While Switzerland is the traditional home of watchmaking, Japan also produces some of the most exciting and intriguing watches in the world. And one of the most prominent names in Japanese watchmaking is Hajime Asaoka and his accessible watchmaking project Kurono. Kurono is so popular that their watches sell out instantly, leading to a period of hype and interest surrounding each launch. Their next launch just so happens to be tomorrow, November 21st, with two pre-order windows at 2am GMT and again at 2pm GMT. The watch in question is the new Kurono Tokyo Chronograph 3 Hisui.
As you can gather from the fact that this is the Chronograph 3, there have been a handful of Kurono Chronographs previously such as the Chronograph 2 Shiro. The Chronograph 3 features a much more refined display with a reduced number of scales to improve its legibility. Specifically, they’ve removed the peripheral telemeter and moved the pulsometer from the centre of the dial to the peripheral position.
This change makes the Kurono Tokyo Chronograph 3 Hisui much more elegant. The absence of a central scale makes the delineations between the sections of the display far cleaner with clear separations between the central white disc, turquoise subdials, jade style ring and white pulsometer. I say “jade style” ring because it’s not actually made from the precious stone, it’s a multi-layer painting that uses a pointillist technique combines with micro-metallic particles to create the impression of the stone.
It’s this jadeite aspect that gives the watch its name Hisui, which quite simply means jade in Japanese. It’s inspired by a certain type of jade found on the coast of Itoigawa in Japan, also known as the Jade Coast. Due to the ban on jade mining in Japan, Itoigawa Jade can only be found as loose stones washed down to the coast by mountain rivers.
This cool new dial is housed in a 38mm stainless steel case with a fairly slim 11.7mm thickness, highlighting the increasing popularity in smaller watches across a wealth of subtypes including chronographs. The case also houses the NE86 automatic column wheel chronograph movement from Seiko, one of their premium chrono calibres they distribute to other brands through Time Module Inc (TMI). It features a solid 45-hour power reserve.
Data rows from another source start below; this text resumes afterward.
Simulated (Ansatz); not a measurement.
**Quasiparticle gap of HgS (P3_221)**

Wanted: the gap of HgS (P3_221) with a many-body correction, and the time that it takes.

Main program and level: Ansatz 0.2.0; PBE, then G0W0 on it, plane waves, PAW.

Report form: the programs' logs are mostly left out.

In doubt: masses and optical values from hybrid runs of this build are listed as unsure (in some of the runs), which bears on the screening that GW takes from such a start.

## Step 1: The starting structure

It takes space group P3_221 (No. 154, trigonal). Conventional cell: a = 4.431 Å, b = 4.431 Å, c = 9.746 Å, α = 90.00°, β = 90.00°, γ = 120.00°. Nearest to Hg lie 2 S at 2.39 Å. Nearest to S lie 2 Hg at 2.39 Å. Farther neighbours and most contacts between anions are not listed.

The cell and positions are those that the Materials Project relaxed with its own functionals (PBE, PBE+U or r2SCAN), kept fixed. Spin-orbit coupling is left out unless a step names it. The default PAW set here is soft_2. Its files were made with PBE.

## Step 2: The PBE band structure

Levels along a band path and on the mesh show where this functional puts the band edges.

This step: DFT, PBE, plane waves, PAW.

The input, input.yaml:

I really like the Kurono Tokyo Chronograph 3 Hisui, it improves on the elegance and legibility of the previous chronographs Kurono have released while retaining the same identity. Plus the colourway is one of the most attractive they’ve ever created. It’s priced at $3,490 (approx. £2,775) and is available exclusively through the pre-order periods tomorrow in limited quantities. To re-iterate, that’s 2am GMT and again at 2pm GMT.
Price and Specs:
More details at Kurono Tokyo.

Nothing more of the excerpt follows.